Quick take — Wrap aws_datasync_task in a reusable Terraform module: locations, scheduled transfers, verification, bandwidth throttling, CloudWatch logging, and filter rules for AWS DataSync migrations. New here? Jump to the Quickstart below to deploy it in minutes; read on for how it works and when to reach for it.
Quickstart (copy-paste)
Minimal, runnable configuration — drop this in a .tf file and fill in the "..." placeholders (each required input is commented):
provider "aws" {
region = "us-east-1"
}
module "datasync" {
source = "git::https://dev.azure.com/teknohut/kloudvin/_git/terraform-modules//terraform-module-aws-datasync?ref=v1.0.0"
name = "..." # Task name; seeds default log group and resource policy …
source_s3_bucket_arn = "..." # ARN of the source S3 bucket.
source_bucket_access_role_arn = "..." # IAM role DataSync assumes to read the source bucket.

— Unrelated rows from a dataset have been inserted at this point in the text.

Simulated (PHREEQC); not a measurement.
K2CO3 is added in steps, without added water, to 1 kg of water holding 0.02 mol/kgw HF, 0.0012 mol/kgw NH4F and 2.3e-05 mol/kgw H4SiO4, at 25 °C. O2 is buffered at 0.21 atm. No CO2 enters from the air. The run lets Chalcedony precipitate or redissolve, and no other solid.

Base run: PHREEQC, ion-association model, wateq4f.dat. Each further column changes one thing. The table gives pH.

destination_s3_bucket_arn = "..." # ARN of the destination S3 bucket.
destination_bucket_access_role_arn = "..." # IAM role DataSync assumes to write the destination buck…
}
Then terraform init && terraform apply. Every other input has a sensible default — see Inputs below to override behaviour.
What this module is
AWS DataSync is a managed data-transfer service that moves files and objects between storage systems — on-premises NFS/SMB shares, self-managed object stores, and AWS storage like S3, EFS, and FSx — handling encryption in transit, integrity verification, retries, and incremental scans for you. A aws_datasync_task is the unit of work: it binds a source location to a destination location and carries the options that govern how the copy runs (verification mode, overwrite behaviour, file metadata preservation, bandwidth throttling) plus an optional schedule and include/exclude filters.
The trouble with raw DataSync is that a working transfer is rarely one resource. You need at least two aws_datasync_location_* resources, the task itself, a CloudWatch Log Group with the right resource policy so the agent can write logs, and a coherent block of task options that production teams almost always get wrong on the first pass (people forget OverwriteMode, leave VerifyMode on the expensive default, or never set LogLevel). This module wraps an S3-to-S3 (cross-account / cross-region) task — the most common managed-transfer shape — into one var-driven unit so every transfer in your estate is created the same way: consistently named, logged, optionally scheduled, and with throttling and filters exposed as inputs instead of hand-edited per task.
When to use it
- One-time or recurring S3-to-S3 replication across accounts or regions where you want verification and a managed retry/incremental engine rather than a Lambda +
aws s3 synccron job. - Lift-and-shift data seeding — pre-loading a target bucket (e.g. a new analytics lake or a DR copy) and then keeping it warm on a schedule.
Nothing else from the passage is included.